Republicans' closing argument: Be afraid, be very afraid.

The GOP has had unified control of government for nearly two years now. Yet, somehow, Republicans' promised return to morning in America, that end of "American carnage," still hasn't arrived, according to both their own standard-bearer and their terrifying campaign ads.

It’s funny, in a way. Unemployment is historically low. Consumer confidence is buoyant. There actually is a compelling, positive story to tell about the state of the country — or at least, the state of the economy — today. Whether President Trump can legitimately claim credit for recent economic trends is a nonissue; we know he has no problem taking credit for things he inherited, including his personal wealth. So at the very least, he could be emphasizing those economic milestones.
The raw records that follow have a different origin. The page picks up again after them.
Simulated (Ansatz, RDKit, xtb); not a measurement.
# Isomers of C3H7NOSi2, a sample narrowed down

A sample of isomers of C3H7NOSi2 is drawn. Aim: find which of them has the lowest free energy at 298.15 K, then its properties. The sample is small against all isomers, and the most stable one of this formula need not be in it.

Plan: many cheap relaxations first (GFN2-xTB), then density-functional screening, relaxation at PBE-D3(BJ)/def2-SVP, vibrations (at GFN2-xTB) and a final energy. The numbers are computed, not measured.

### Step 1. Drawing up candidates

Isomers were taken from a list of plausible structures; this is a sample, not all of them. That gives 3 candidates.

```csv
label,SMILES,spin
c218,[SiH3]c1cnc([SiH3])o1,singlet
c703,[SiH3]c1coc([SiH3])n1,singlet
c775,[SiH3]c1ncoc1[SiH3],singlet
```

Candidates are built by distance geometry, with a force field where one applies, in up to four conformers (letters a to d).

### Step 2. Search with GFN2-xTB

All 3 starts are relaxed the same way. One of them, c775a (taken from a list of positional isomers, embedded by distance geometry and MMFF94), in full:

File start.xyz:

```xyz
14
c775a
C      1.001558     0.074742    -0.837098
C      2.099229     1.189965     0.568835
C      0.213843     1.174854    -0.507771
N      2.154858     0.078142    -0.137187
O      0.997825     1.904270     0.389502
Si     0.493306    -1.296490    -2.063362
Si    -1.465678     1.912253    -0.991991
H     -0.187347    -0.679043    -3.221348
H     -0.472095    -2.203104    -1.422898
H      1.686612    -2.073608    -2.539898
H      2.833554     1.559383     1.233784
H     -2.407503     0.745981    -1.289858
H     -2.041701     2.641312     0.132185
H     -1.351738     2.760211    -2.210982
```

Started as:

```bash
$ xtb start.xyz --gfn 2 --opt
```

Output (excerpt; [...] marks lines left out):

Sometimes Republican leaders and strategists complain that the party, and particularly the president, have done so little economic cheerleading. And White House advisers overtly do try to nudge Trump toward highlighting the strong economy.

On Wednesday, for instance, National Economic Council Director Larry Kudlow "interviewed" his boss at a White House event. Kudlow opened his softball questions with: "So Mr. President, nobody wants to talk about the economy anymore, so let's talk about the economy."

Trump partly obliged, offering the expected lies and hyperbole. He claimed his tax cut is the "biggest that we've ever done" (it's not) and that the stock market has risen "close to 50 percent" since the last election (it hasn't). But before he could even formulate those fibs, he couldn't help but first offer some of his standard fearmongering — about that scary caravan of penniless asylum seekers, who are still some 1,000 miles away from the U.S. border.

Even on occasions when he has stayed on task in touting economic and financial market metrics, he still typically frames the message not exactly as an achievement but as a warning.

"If you want your Stocks to go down, I strongly suggest voting Democrat," he tweeted Tuesday. He said this after the stock market had just suffered a rout apparently triggered not by midterm news but by reports of a coming escalation in his trade wars.

Maybe this tweet was simply about establishing a fall guy for when — not if — the business cycle turns. (He has been setting up the Federal Reserve as a possible scapegoat, too.) But it's also quite thematically similar to the political message he offers on other, non-financial issues: Stay fearful.

Or put another way: Nice little 401(k) you’ve got there. Be a shame if something happened to it.

Regardless of what Kudlow, House Speaker Paul Ryan, R-Wis., or others are advising, Trump has good reason to pivot away from plugging his supposed economic successes, and instead return to pumping up public anxiety.

First is that inflation-adjusted wage growth is still relatively tepid. Singing the praises of the economy even as paychecks stagnate may backfire, at least if voters think the party is ignoring their frustration. Plus, of course the main policy achievement Republicans would have to name-check when hyping their economic record would be their deficit-ballooning, plutocratic tax cut, which remains unpopular.

But more significantly, Trump has figured out that fear is much more politically useful, and motivating, than festivity, especially among his base.

When Trump accepted his party's presidential nomination in 2016, he declared that the system was broken, and darkly promised that he alone could fix it. If today he declares that he has already fixed everything, then what motive do his voters have to go to the polls?

Policy wonks and pundits often point out that Trump does not appear terribly interested in correctly identifying policy problems. He’s even less interested in actually solving them. But his disinterest in notching policy achievements — by passing immigration reform, say, or repealing Obamacare, or persuading China to actually do whatever it is he’s trying to get them to do — may actually help rather than hurt him.

He needs the barbarians to be at the gates; the "deep state" undermining his agenda; the "enemy of the people" victimizing him and his Forgotten Men. If he ever definitively declares victory over the forces he has told his loyal foot soldiers to fear, the war is over, and they'll lay down their arms.

Trump's core voters are political doomsday preppers; he needs them to keep prepping.